Friends of the Earth Scotland said this delay was “disappointing”, adding that it will mean the LEZs will come into effect five years after they were first announced by the government.

Now the group is marking Clean Air Day by calling on people in the city to contribute their views.

The current consultation, which can be accessed by clicking here, began on September 14. It will come to an end on Sunday, and feedback is expected on January 4 next year.

Gavin Thomson, air pollution campaigner for Friends of the Earth Scotland, said: “We need as many people as possible to have their say on this low emission zone consultation; this is about clean air for people in Aberdeen, it’s about tackling climate change, and it’s about making a city that businesses and tourists will choose over the competition.

“To be effective, Aberdeen’s zone needs to cover a large area, to ensure all pollution hot spots are dealt with, and includes all vehicle types.

“The option from the council that covers the city centre masterplan area would ensure that all the persistent pollution hot spots are addressed.

“The low emission zone will be introduced over the next few years, until the oldest of every vehicle type will be prevented from entering the zone.

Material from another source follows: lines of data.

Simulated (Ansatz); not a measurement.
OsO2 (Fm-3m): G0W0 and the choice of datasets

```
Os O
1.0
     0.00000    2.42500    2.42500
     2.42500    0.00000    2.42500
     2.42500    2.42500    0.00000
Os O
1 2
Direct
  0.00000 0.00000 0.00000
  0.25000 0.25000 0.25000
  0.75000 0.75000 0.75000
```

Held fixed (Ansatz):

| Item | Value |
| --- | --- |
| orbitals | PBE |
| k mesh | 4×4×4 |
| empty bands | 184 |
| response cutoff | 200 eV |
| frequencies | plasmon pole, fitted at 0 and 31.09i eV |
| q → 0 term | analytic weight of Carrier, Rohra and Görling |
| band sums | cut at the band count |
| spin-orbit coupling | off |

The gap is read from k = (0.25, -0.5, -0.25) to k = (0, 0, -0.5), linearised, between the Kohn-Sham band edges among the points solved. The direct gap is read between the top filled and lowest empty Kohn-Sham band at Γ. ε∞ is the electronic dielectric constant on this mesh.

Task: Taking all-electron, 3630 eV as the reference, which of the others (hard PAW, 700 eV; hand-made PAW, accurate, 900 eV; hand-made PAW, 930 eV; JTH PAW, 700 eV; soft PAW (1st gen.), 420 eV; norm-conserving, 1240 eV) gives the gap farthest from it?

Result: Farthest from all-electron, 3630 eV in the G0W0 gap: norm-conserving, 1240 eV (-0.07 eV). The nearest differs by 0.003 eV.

“It is critical that we use this period to improve our public transport, and make sure the city has a joined-up cycle network.

“After a long wait, it’s great to see Aberdeen Council finally bring forward the options for the city’s low emission zone. Cities in Scotland, including Aberdeen, have been breaching legal air quality limits since 2010, putting public health at risk.

“The longer we wait the more people are exposed to dangerous air pollution as they go to school, to work or visit the city centre.”